Yesterday, The Next Web reported that Chrome has surpassed Internet Explorer as the web’s most used browser. This continues a trend we’ve been watching since Chrome became the dominant browser for social users in February of this year.

(Click for larger version)

The data in this graph is presented with the percentage breakdown of browser use in the AddThis network.  IE and Chrome show a clear pattern where IE gets a higher percentage of traffic during the week but Chrome dominates the weekends.  As Chrome’s popularity increases it will be interesting to see what System Administrators do when their users start demanding Chrome in the workplace. While Chrome and IE battle each other for the top position, Firefox’s percentage of traffic is essentially flat. This may be the result of Firefox’s penetration into the workplace market and loyal user base.

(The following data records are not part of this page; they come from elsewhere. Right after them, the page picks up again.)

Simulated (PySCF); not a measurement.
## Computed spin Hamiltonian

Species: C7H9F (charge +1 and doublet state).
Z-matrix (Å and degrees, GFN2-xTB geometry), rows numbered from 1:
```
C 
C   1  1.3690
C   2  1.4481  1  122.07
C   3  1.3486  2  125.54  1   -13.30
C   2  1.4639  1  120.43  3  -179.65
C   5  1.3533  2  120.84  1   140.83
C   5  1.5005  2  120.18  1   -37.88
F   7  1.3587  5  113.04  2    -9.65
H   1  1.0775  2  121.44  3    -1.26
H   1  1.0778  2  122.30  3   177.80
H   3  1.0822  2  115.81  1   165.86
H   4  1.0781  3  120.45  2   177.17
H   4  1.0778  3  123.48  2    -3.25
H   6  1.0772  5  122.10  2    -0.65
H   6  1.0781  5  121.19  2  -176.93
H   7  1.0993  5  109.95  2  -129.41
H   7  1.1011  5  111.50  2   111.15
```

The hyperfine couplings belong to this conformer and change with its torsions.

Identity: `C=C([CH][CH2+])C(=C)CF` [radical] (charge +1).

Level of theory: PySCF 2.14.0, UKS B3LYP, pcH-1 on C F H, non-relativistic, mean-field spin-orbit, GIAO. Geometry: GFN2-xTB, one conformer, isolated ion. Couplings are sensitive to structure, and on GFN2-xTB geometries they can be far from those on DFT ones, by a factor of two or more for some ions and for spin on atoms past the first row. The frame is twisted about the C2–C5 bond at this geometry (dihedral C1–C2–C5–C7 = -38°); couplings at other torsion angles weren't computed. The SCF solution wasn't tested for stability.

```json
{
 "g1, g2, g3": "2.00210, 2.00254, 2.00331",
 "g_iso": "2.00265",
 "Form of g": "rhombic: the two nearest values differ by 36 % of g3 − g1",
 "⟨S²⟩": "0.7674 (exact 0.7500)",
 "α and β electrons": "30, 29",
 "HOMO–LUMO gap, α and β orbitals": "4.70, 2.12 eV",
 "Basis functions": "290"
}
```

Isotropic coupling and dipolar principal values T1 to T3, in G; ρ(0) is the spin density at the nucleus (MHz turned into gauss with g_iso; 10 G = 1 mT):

Overall, the rise of Chrome in the past 6 months is impressive. The Google browser, first launched in 2008, surpassed Firefox on the AddThis network in November of last year, as we highlighted in our 2011 Sharing Trends.

With just-released data from Statcounter, it looks like Chrome is now winning the desktop browser wars. The milestone even made the browser’s Wikipedia page (clearly the measurement of all things being officially official). This news is an especially exciting development with all of the recent announcements surrounding Web Intents, which Chrome has already included in its latest release.

Subscribe to updates for the AddThis blog for more information surrounding Web Intents, as well as other data insights from our network.

 

  • As much as this is a story of Explorer vs. Chrome, there is also a bigger story in here when it comes to Firefox.

    Long ago one would have thought it would be Firefox that would have eclipsed Explorer’s dominance of the market, party because of the story of open source vs. big brother. However, that (and a large part of Chrome’s market share) has been coming from people moving from the firefox platform, from open source to the new big brother – and interesting development

  • Lee

    The service used for the facts above — statcounter.com — depends on the Web site having the code from that site on their pages, just like Google Analytics and others. It’s not really a good judge of what browsers are being used as who knows what the sites are, their monthly traffic, etc.?

  • This is very interesting news, especially the part about Firefox having a flat growth rate. One thing I’ve wondered about as a Firefox user myself, is whether the lack of add-on upgrades affects Firefox growth. Sure, they’ve got plenty of add-ons but their recent upgrades have not been backward compatible with things like Google Toolbar. I actually had to load an older version of Firefox in order to keep my Google Toolbar (which I really like). But how many people would go to that trouble? I’m guessing a lot of people would switch browsers.

    Michael

  • Lee

    Why is my comment still awaiting moderation while people are posting after me? Is it because I questioned the stats?

  • Kori Hill

    Hey Lee, not at all! You are more than welcome to question any of the stats posted here. :) Not sure if or how any comments got moderated before yours did. Sorry for the delay!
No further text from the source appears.